Our tourism set to take `a bruising’

Tuesday, January 8th, 2002

Ashley Ford

B.C.’s beleaguered tourism industry could take another $400­million-revenue hit this year as the global travel fallout from Sept. 11 continues.

That will come on top of the expected drop of $800 million in revenue for 2001, Rod Harris, pres­ident and chief executive of Tourism B.C. told The Province in an interview from Victoria yes­terday.

“These are all very preliminary estimates,” Harris said, but he acknowledged the industry is in for a very bruising year.

“This is all new territory for us and is the first time we have ever seen this,” said Harris.

Tourism has been one of the few constant growing sectors in the B.C. economy for more than a decade. Tourism B.C.’s latest projections show revenues falling for 2001 (the official year-end is March), from $9.5 billion to $8.7 billion.

Harris now expects another five ­per-cent revenue drop in 2002 which would bring revenues to around the $8-billion level, a mas­sive total $1.2-billion revenue tum­ble in just two years.

But he remains upbeat. He said this year could work out better than anyone currently anticipates.

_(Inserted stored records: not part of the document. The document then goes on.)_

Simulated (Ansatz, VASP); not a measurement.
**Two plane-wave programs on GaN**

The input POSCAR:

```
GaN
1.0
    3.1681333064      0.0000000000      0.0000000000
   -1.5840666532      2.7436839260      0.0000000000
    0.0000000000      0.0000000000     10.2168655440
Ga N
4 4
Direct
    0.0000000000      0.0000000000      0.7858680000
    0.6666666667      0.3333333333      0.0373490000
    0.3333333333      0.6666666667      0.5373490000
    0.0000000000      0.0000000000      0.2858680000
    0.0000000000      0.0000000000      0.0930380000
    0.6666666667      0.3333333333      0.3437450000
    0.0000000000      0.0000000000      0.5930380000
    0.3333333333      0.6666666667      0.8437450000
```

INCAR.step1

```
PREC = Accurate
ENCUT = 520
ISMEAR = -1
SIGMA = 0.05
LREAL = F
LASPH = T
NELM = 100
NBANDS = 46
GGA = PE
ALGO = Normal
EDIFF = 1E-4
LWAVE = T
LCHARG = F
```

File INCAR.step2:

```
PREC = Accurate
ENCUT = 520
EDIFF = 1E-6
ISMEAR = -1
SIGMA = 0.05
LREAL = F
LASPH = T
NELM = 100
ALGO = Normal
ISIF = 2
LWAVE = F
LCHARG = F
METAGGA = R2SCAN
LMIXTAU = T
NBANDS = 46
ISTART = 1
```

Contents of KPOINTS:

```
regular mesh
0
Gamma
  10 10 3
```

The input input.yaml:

For instance, he said, it is just too early to predict how the key U.S. visitor market will respond. “We just don’t know at this point in time.”

Tourism Vancouver has the same outlook- projecting a drop of between nine per cent to 14 per cent in visitors this year.

It originally projected 8.8 mil­lion overnight visitors for 2002 and has now dropped that to 7.6 million to 8.1 million. That will result in a drop in direct spend­ing of over $200 million.

Walt Judas, spokesman for Tourism Vancouver, said it pro­jects there were 8.1 million overnight visitors last year, down from the predicted 8.6 million. He also stressed the numbers are very preliminary.

“Now we are projecting 7.6 mil­lion to eight million overnight vis­itors for 2002,” Judas said.

It’s difficult to gauge the possi­ble job impact, Harris said. The industry is one of the largest employers in B.C.’s economy and employs 115,000 directly.

But when you factor in indirect and tourism-dependent jobs the number rises to 235,000, he said.

“We simply have no data yet on how the situation might affect jobs,” he said.